Mileposts on the Leeds and Liverpool Canal

The Act of Parliament permitting the construction of a 127-mile canal that would go all the way between Leeds and Liverpool was passed in 1770, and the first stretch of canal linking Skipton to Bingley was opened in 1773.  The canal was gradually extended over the next 43 years until the final section, the Wigan flight, was opened on the 22 October 1816 and Leeds and Liverpool were finally linked.

Milepost at the start of the canal

The canal was originally marked with stone mileposts, though these only extended from Leeds to Johnson’s Hillock at Chorley, and from Aspull near Wigan Top Lock to Liverpool (the length in between actually being the Lancaster Canal). One or two of these survive, though with no surviving markings, in the Wigan area.

The existing cast iron mileposts date the 1890s. They were installed as a response to legislation introduced to regulate canal freight tolls – the Railway and Canal Rates, Tolls and Charges Order of 1893.  This prompted the whole of the canal to be re-surveyed and new mileposts, along with half and quarter mileposts, installed along the towpaths.

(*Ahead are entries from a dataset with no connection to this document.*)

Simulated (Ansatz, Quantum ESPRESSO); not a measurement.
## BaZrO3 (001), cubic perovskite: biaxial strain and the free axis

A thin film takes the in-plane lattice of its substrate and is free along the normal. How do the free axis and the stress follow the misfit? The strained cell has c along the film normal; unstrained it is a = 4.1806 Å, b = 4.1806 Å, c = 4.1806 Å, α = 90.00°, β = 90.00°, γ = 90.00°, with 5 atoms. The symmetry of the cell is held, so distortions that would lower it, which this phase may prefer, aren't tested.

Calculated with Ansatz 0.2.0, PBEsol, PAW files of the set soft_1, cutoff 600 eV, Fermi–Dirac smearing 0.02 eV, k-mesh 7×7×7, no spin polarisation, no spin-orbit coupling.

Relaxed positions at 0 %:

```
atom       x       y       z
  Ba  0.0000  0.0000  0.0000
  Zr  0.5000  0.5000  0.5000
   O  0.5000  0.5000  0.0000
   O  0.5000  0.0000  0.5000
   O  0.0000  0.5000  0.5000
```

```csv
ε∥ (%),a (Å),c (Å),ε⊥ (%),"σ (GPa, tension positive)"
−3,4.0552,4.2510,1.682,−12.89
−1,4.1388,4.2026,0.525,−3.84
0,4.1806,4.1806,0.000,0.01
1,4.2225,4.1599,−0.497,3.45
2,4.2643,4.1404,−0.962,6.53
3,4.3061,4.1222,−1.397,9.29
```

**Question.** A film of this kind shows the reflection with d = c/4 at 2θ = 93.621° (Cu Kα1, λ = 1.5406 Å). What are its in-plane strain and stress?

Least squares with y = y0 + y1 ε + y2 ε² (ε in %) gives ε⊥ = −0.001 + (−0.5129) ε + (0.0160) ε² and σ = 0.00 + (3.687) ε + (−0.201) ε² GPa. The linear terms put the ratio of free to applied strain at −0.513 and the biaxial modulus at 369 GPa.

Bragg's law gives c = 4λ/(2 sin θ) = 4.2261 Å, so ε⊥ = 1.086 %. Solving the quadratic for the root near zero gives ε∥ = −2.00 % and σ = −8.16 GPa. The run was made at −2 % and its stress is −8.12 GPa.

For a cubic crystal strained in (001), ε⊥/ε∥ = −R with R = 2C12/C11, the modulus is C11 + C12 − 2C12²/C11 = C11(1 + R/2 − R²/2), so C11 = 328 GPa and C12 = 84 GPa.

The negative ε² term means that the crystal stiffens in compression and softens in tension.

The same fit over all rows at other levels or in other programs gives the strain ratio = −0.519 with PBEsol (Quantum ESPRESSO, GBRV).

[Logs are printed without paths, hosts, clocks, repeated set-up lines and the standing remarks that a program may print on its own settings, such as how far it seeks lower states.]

200 years later the mileposts had become damaged and approximately a third of the original 127 were missing altogether.  In 2003 the British Waterways Board (now the Canal and Rivers Trust) sponsored a programme to clean and paint the mileposts between Bingley and Gargrave, and cut back the vegetation.  A survey then found that nearly 25% of the posts were missing and that only one milepost was complete.

And so to celebrate the bi-centenary of the completion of the canal the EveryMileCounts Project was established, aiming to restore all of the mileposts, replacing those that were missing, repairing those that were damaged, or simply cleaning and repainting those that were intact – and to do as much of this as possible with the help of the communities that live along the canal.

All the mile-markers are now in situ, about 20 of the 33 missing half-mile plates have been re-instated, though the 85 missing quarter-mile plates are still absent.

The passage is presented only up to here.